Regular size:
Thickness:≥0.5mm
Outer diameter:≤214mm
Length:≤6000mm
The titanium tube is light in weight, high in strength and superior in mechanical properties. It is widely used in heat exchange equipment such as tubular heat exchangers, coil heat exchangers, serpentine heat exchangers, condensers, evaporators and pipelines. Many nuclear power industries use titanium tubes as their standard units.
Different grades for different purposes
There are many different grades of titanium, and they all have various characteristics that make them ideal for specific sectors of the chemical process industry. Titanium grades 1, 2, 7, 9, and 12 have been used in the past for high-quality, corrosion-resistant heat transfer equipment.
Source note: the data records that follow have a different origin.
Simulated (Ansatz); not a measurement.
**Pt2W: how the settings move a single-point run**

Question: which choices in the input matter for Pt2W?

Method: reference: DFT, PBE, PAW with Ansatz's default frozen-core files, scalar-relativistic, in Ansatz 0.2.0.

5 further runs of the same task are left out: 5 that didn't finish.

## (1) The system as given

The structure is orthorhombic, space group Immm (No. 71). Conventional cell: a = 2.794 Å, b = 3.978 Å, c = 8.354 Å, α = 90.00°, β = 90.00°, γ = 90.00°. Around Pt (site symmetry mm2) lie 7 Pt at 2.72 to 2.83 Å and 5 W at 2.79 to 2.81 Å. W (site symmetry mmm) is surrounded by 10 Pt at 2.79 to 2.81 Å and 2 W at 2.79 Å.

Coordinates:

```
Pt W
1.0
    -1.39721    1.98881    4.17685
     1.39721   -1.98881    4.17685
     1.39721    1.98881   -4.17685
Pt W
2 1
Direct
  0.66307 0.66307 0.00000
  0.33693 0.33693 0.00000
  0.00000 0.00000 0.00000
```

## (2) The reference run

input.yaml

The most commonly-used grades of titanium for heat transfer equipment are grade 2, unalloyed (commercially pure) titanium are grade 7, and basic grade 2 with a palladium addition for increased corrosion resistance. Grade 1 is used primarily for plate and frame exchangers, while grade 9 (with aluminum and vanadium additions) is used for shell and tube exchangers when higher strength is required for the tubing. Grade 12 is an alloy of titanium with a small amount of molybdenum and nickel and is used for slightly high strength and higher corrosion resistance, especially where crevice or under-deposit corrosion may be an issue.
Titanium tubes can be used in applications where the fluid in the tubes move at high velocities and are normally used with a zero-corrosion limit, thus reducing the required wall thickness. Titanium is resistant to fouling, has a high corrosion fatigue limit, and is resistant to impingement or erosion attack. Therefore, titanium is ideally suited for a wide variety of heat transfer applications – especially those involving seawater, brackish water cooling, or steam heating. When the corrosivity of the chemicals make it necessary to use higher alloys like titanium, it is essential that the system be designed for maximum efficiency to ensure that the overall cost of the heat transfer is minimized. This will stand true regardless of the design used for the heat exchanger.